Q. My horse often gallops off after a jump. Sometimes he even humps his back and pitches. My trainer said my lower legs are slipping back and I’m catching my horse in the sides with my heels. Can you recommend any exercises for me to fix this problem?
The first is to jump low fences without your irons. (You’ll be more comfortable if you remove your irons and leathers from your saddle.) It’ll become evident right away that you must keep your legs tight and still or you’ll have a hard time staying with your horse’s motion over the jump. When jumping without irons, it often helps to think about raising your toes up rather than keeping your heels down. Either way, concentrate on stretching your calf muscles down and holding your lower legs at the girth.
Once you’ve put your stirrups back on the saddle, try the next exercise. Jump with only one hand holding the reins. You can hold your free arm out to the side or place it behind your back. You might be surprised to discover how much you’d been relying on your hands for support. By holding the reins with only one hand, you’ll have to depend on your lower legs to support your upper body. Again, in order to maintain a secure seat, you’ll have to keep your heels down and your legs still.

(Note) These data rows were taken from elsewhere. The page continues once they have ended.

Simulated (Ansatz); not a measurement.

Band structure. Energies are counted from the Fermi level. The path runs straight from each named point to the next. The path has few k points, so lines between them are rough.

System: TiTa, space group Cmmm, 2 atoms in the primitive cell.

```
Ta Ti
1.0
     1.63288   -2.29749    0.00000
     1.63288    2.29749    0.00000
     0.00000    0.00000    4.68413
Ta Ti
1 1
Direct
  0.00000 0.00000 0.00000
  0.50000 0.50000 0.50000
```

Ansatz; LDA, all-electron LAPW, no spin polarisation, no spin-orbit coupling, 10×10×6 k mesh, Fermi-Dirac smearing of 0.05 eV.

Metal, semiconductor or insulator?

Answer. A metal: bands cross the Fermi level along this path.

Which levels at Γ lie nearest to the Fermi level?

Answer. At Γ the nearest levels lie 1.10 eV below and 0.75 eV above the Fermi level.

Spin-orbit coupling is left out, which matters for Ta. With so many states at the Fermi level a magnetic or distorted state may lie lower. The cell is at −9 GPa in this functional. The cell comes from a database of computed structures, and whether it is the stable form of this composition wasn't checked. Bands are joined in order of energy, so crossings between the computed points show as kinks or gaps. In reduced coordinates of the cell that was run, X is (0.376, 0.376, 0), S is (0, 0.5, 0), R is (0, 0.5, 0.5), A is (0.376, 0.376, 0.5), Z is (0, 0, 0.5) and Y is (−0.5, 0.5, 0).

Finally, tie the stirrup irons to your girth with strands of yarn. Make two loops from the inside branch of your iron to your girth. Each iron should only move about six inches in any direction. This will physically hold your lower legs in the correct position and will prevent your heels from bumping your horse’s sides. The goal here is to help you feel where your legs should remain when you jump. Once your legs are more secure, your upper body won’t tip forward in mid-air over the jump and your horse will be less likely to speed up when he lands.